Well the beaver gods were kind to me yesterday. The wonderful artist Amy Gallagher Hall wrote me back and said she was a great beaver fan and had seen the new kit THAT VERY NIGHT! She thought what we were doing was wonderful and wanted to help, but alas she was leaving for an extended back packing trip and would be gone for three weeks during the festival. She definitely would like to help next year though!
I also heard from Jake Chant of the Devon Wildlife Trust who was advised by Mark Elliot to reach out to me (ME!) specifically on the overlap between the river use between beavers and people along the River Otter. Issues included recreational swimming by people, dog walking, and fly-fishing. There had been a near beaver attack a few weeks ago on a dog that got too close for comfort. Did I have thoughts about what might help?
Okay, I confess, I was chuffed that folks 5361 miles away would as me for advice, but then I got serious and told them that the primary issue of dog attacks happened in June and July because the beavers were protecting offspring. If they could get folks to keep their dogs on a leash in the morning and evening during the summer months it wouldn’t be an issue. The rare cases where beavers attacked human swimmers were all beavers with rabies, which the UK has worked very hard not to have.
And as for the fly-fishers worried about beaver attacks because the scary beavers slap their tails at them in the water?

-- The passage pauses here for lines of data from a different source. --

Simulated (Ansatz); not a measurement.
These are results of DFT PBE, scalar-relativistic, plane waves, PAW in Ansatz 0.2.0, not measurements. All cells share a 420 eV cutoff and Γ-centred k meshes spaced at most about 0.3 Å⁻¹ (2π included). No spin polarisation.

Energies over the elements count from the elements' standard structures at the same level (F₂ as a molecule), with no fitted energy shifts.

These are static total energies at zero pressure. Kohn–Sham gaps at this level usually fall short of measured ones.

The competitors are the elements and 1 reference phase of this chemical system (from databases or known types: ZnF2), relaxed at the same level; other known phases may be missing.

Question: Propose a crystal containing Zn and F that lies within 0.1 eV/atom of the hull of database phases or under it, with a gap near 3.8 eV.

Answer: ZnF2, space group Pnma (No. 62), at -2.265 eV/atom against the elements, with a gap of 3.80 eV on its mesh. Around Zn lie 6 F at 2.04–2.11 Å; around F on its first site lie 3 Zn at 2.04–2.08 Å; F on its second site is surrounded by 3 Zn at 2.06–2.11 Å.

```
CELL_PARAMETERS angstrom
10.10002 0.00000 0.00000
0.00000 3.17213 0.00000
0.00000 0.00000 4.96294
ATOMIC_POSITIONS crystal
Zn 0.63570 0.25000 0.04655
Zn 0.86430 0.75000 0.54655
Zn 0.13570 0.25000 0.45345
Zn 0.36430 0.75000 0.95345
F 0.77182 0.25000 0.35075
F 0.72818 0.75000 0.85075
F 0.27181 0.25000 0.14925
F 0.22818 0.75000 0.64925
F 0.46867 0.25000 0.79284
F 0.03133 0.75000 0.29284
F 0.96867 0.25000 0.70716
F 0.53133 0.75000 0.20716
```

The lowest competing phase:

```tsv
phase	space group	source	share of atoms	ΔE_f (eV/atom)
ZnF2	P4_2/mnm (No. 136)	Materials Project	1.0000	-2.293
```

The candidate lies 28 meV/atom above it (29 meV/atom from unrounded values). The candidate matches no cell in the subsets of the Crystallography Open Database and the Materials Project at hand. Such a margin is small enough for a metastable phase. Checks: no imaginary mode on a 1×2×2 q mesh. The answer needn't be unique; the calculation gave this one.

(What enormous sissies, I thought but didn’t say.) What I did say was that there are plenty of fly-fishermen in the US who love beavers and introduced him to Dougald Scott. Dougald is on the board of directors for the NCCFF and the salmon restoration federation and wrote a great article on the importance of beavers in the 2012 newsletter. I sent him a copy and said he should go looking until he found an un-phobic beaver friend that loved to fly-fish- because education requires allies. And if you can’t find one, make one!
And then I sat down and realized I should have had this thought years ago.